Why we shouild retire Ogwal’s seat

Author: Phillip Matogo. PHOTO/FILE

What you need to know:

  • We all agree that we have too many parliamentary seats, so why not kill several birds with a single stone by honouring stellar public service and reducing governmental costs?

It was reported last Monday that, in the wake of Cecilia Ogwal’s death; seven aspirants have thrown their hats into the ring to duke it out for the Dokolo Woman MP seat. 

Laid to rest in a solemn ceremony at her home in Dog-Gudu Village, Alito Subcounty in Kole District last Friday, Ogwal has transitioned to the Great Beyond as the freak show that is our politics continues. 

Agreed, life does go on.

However, the outpouring of grief and adulation which met with Ogwal’s death is indicative of her enduring greatness. 

So why not use this moment to honour her further?

Let me explain. 

In sports, retiring the number of an athlete after that athlete has left the team, retired from the sport, or has died, is a way to honour that sportsperson by taking his or her former number out of circulation.

Professional football, much beloved by Ugandans, has witnessed clubs such as AS Roma, AC Milan, Ajax, Internazionale, Napoli, Manchester City, Lens, Lyon, Nantes and Swansea City retire shirt numbers; Milan retiring Franco Baresi’s Number Six shirt and Paolo Maldini’s Number Three. 

If we could do the same in politics, Ogwal’s seat would be similarly retired and thereby merged with another constituency. 

In fact, we should not stop there. 

Every outstanding parliamentarian who dies while still serving in Parliament should have their seat subsequently retired and merged with another precinct. 

Again, that fallen legislator should be honoured further by his or her family being taken care of as wards of the state. 

The positive effects would be manifold. 

Still, I shall name but a few. 

One, it would encourage parliamentarians to work in the public interest and thusly be accorded the same honour. 

In the process, MPs would fight to build legacies; instead of war chests buoying their chances of re-election. 

Two, as MPs do right by their constituencies in order to safeguard their legacies, their constituents will reap from this implied parliamentary altruism. 
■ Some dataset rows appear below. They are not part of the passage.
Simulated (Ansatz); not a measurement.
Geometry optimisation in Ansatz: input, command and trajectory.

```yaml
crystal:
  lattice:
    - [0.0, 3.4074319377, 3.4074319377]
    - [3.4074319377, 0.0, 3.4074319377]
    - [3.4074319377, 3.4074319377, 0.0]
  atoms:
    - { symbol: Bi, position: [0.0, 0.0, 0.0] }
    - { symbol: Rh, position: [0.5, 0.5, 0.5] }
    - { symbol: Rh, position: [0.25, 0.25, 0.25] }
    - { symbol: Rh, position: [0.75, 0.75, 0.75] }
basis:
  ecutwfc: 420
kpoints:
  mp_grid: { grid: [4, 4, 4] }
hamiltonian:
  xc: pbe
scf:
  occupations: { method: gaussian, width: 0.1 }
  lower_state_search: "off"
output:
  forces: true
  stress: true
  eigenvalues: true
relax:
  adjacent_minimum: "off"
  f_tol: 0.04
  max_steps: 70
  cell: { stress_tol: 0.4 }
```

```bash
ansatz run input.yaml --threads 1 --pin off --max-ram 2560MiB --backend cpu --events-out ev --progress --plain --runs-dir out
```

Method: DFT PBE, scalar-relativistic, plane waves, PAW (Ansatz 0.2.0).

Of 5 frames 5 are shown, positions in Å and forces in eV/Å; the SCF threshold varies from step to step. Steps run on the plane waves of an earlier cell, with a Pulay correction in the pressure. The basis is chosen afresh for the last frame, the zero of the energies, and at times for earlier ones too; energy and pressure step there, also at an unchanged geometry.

Three, by retiring constituencies and thereby joining them to other constituencies, we will ease the cost burden on the national fiscus.

Four, and this feeds off the third effect, is that of the creation of larger constituencies by joining a deceased MP’s constituency to another one. 

This will lead to a less balkanized state. It would also lead to the benefits accruing to larger political communities.

These benefits of scale arise from the better provision of public goods, markets brought into closer harness to catalyze economic exchange as well as offering greater political power through lobbying and the protection against external shocks which come from economic downturns. 

In brief, we would be moving in the same spirit as that which is shaping the formation of the East African Federation. And, I might add, bringing us closer to national unity and pan-African togetherness.  

We all agree that we have too many parliamentary seats, so why not kill several birds with a single stone by honouring stellar public service and reducing governmental costs?

This may even be called the Ogwal bill, if ever tabled in parliament. 

I sincerely believe we must sluice our crocodile tears when important personages die by not only ensuring they tower in death. But by turning their deaths into monuments to the exemplary lives they lived. 

Anything short of this will expose our eulogies for the dead as perfunctory and procedural.

The subtext of which recalls the words of François-Marie Arouet, better known by his nom de plume M. de Voltaire, when mocking such eulogies: “He was a great patriot, a humanitarian, a loyal friend; provided, of course, he really is dead.”